Education interest is a term describing the interest paid on loans that are used solely for the purpose of paying for higher education. These loans are used by students and their parents; they are used for the payment of college tuition. In return for these loans, borrowers must pay back the principal of the loan over time along with education interest payments at a rate either determined at the start of the loan or in conjunction with national interest rates. Certain countries allow students to deduct these interest payments from their taxes if they meet qualifications.
Loans are used to pay for many of life's priciest expenditures. For example, people use loans to buy homes or open businesses. In most of these loans, the basic transaction allows borrowers to receive money up-front in exchange for eventual repayment of the principal along with interest payments at some percentage rate. Student loans to pay for college work the same way, so borrowers must be concerned with the rates and policies governing education interest.
In many cases, the rate of education interest is tied to some sort of overarching interest rates at work in the country where the loan was taken out. For example, in the United States certain student loan rates are tied to the interest rates of Treasury bills bought by investors. These loans are usually offered by the federal government. Other student loans may be available from private lenders, and would have different rates attached.
The reason that many students are willing to take on student loans and education interest payments is that they are unable to pay the substantial tuition required to attend most colleges and universities. Student loans are a lot like investments, for both lenders and borrowers. Lenders receive interest payments to compensate for the risk that they take on when authorizing loans, while borrowers, or students, invest in an education that they hope will pay off in their future lives.

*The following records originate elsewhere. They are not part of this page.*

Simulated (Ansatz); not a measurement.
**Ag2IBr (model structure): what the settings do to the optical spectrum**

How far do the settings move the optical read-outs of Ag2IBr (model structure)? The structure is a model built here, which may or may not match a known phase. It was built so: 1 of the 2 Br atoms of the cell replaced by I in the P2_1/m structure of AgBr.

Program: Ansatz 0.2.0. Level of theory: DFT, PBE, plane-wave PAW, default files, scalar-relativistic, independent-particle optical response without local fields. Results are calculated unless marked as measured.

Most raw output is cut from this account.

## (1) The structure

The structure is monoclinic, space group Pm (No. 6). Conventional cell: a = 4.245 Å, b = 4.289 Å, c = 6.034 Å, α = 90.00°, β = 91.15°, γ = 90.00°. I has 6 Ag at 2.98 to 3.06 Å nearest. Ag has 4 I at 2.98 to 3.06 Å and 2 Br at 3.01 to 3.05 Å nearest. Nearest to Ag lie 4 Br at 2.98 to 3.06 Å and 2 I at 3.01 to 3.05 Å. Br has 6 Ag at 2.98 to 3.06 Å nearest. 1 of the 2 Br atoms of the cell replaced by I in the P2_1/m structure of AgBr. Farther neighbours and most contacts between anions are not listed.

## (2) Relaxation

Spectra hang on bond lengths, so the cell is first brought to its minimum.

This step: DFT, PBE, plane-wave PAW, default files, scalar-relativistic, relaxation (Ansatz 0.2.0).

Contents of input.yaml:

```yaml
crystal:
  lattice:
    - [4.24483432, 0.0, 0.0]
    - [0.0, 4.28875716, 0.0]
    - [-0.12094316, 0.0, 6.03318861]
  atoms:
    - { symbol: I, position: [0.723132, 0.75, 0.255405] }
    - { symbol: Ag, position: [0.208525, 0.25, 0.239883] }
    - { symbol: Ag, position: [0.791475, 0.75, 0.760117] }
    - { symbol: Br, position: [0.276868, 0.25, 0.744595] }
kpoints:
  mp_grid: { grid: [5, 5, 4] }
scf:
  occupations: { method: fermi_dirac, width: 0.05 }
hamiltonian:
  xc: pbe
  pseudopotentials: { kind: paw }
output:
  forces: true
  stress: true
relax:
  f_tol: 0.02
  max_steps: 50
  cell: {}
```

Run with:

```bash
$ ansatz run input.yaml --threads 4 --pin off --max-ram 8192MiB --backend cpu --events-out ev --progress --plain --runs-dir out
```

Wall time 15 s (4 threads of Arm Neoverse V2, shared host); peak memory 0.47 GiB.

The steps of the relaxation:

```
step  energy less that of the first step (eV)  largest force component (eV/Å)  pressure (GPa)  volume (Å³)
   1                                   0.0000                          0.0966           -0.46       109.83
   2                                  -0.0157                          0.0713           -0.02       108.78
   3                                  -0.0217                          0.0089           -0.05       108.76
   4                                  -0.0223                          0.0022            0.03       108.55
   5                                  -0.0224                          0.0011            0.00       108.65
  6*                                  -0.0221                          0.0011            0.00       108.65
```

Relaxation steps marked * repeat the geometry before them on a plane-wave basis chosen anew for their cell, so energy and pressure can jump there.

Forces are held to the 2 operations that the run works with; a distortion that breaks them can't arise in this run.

To help offset the costs of paying education interest, some governments allow students to receive some tax relief in the form of interest deductions. As an example, students in the US may be able to deduct the amount they paid on interest during the year on their annual taxes. Depending on the type of loan they hold and whether or not they meet certain income requirements, students can take advantage of this benefit to help defray the cost of their education even further into the future when they are more prepared to deal with them.